As most of you may be aware, I am a closeted hippie. I don't wear tie dye, or hemp, or listen to The Grateful Dead. I do buy recycled water bottle purses and I am borderline psychotic about recycling.
Our recycling program is completely lame out here. I can only recycle category 1 and 2 plastics. This fact alone drives me batty. I have to throw away whole piles of plastic! I cry a little inside when I relegate a category 5 plastic to it's circular bin of death.
Anyway, the recycling has made a huge dent in our trash bin. It's barely half full by the time the garbage truck comes around, which is twice weekly. If it didn't smell so bad (ewww, diapers!) I would say we could cut the garbage runs down to once a week!

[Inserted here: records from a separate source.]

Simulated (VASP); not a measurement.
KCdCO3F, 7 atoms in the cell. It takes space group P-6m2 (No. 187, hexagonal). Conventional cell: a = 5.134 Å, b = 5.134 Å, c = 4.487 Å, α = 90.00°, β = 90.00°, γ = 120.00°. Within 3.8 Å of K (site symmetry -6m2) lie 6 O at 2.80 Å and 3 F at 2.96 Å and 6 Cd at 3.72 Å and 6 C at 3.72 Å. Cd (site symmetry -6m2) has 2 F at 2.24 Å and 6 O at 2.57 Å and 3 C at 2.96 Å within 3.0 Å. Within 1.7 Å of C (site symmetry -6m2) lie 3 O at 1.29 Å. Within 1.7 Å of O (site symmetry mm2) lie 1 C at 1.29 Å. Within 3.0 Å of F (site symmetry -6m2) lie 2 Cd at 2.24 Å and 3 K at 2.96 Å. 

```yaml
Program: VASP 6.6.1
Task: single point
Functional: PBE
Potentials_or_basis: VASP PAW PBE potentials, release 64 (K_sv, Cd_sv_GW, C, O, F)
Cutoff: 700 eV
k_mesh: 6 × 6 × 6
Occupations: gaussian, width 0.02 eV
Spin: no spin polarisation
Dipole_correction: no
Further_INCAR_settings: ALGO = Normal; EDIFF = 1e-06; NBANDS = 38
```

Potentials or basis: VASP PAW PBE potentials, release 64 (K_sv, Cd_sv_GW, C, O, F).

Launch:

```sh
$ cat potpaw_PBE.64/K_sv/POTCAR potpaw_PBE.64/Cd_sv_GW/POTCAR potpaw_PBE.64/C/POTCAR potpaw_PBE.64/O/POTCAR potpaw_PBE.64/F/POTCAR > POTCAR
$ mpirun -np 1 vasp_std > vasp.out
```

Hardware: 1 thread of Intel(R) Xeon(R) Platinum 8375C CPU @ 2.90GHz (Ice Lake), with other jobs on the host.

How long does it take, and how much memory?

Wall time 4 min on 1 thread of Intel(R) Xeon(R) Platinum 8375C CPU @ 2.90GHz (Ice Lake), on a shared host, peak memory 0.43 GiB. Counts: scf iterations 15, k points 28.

The recycling truck, however comes a measly every other Friday. Recycling builds up in my garage. The pitiful containers they provide are too small. And I went out and bought more containers- but they get stolen every time- along with all the soda cans. Someone in my neighborhood literally goes through my recycling, takes out all the aluminum to sell back at 5 cents a piece and then, unable to carry such a large load, runs off with my bin- his new bin... of cans. Infuriating.
But alas, this is not what is currently driving me crazy. Last recycling pick up, I was deathly ill and having a bad day. I forgot to take the recycling to the curb. It has now been three weeks since our last pickup, and I've got a whole week more to go. The recycling has completely taken over the garage. Do you know what sound a milk jug makes when you run over it with your car? I do. And I thought my transmission exploded. Scared me to death.
I trip over the cardboard boxes I've assigned for emergency recycling holding. I trip over these every time I'm loading the kids into the car.
The husband suggests that I just throw all of it away! I simply cannot do it. What a terrible and horrible waste it would be.
... and I've been stubbing my toe on this crap for three weeks. It is going in that recycling truck... oh yes.